As a side note, specifying quattro all-wheel drive eats into boot space, by around 35 litres on the Saloon/Cabriolet and 40 litres on the hatch/Sportback. The RS3 and e-tron models have the smallest ‘regular’ boots of all, losing 100 litres over other Sportbacks – the RS3 due to the sporty chassis and exhaust back box, and the e-tron thanks to its lithium-ion battery pack. Both cars record 280 litres with the seats up and 1,120 litres when the seats are down.
Reliability and Safety
The A3 is an impressively safe car, having scored the maximum five stars in Euro NCAP’s crash tests. Of particular note is its result of 95 per cent in the adult occupant protection category.
Audi has stocked the A3 with impressive levels of big-car safety kit, too. These include optional radar-controlled cruise control that maintains a set distance to the car in front, lane-keep assist, hill-hold assist and a pre-sense system to prepare the car in the event of an accident. Another optional safety feature is a self-park system that will help you get into a tight parking space.
The A3 also put in an impressive performance in the Auto Express Driver Power 2015 survey, coming 27th out of 200 cars.
Audi’s standard warranty is three years and 60,000 miles, which is unlimited mileage for years one and two, with the 60,000-mile cap coming into effect in the third year. For either £245 or £545, that can be extended to four years and 75,000 miles (years three and four mileage limited) or five years and 90,000 miles (years three to five are mileage limited).
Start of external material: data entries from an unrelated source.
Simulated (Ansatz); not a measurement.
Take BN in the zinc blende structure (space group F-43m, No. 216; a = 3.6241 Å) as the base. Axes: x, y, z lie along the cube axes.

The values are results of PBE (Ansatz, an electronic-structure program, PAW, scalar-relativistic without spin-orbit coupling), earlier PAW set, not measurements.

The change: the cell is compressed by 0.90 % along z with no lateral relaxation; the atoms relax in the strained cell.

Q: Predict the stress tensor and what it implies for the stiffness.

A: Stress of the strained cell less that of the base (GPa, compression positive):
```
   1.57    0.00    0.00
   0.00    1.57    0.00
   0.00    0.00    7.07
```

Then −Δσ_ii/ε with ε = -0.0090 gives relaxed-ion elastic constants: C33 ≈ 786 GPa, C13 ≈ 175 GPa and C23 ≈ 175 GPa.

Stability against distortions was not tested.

The battery on the e-tron model is covered by a separate, eight-year/100,000-mile warranty, but Audi says that a reduction in battery power capacity of between 10 and 30 per cent in the warranty period is normal degradation and thus not a claimable item.
The service schedule ranges from 9,000 miles for minor checks to 19,000 miles for a full service. Audi offers a range of fixed-price deals, including Audi Complete, so maintenance shouldn’t prove too costly.
Whether your car qualifies for a fixed or flexible schedule of servicing depends on your annual mileage, with Audi stating that any car that covers more than 10,000 miles per year should have flexible maintenance patterns.
Bear in mind that the A3 e-tron plug-in hybrid can only be sold from and maintained by a network of just 34 Audi specialist centres in the country, so it is not available from every dealership.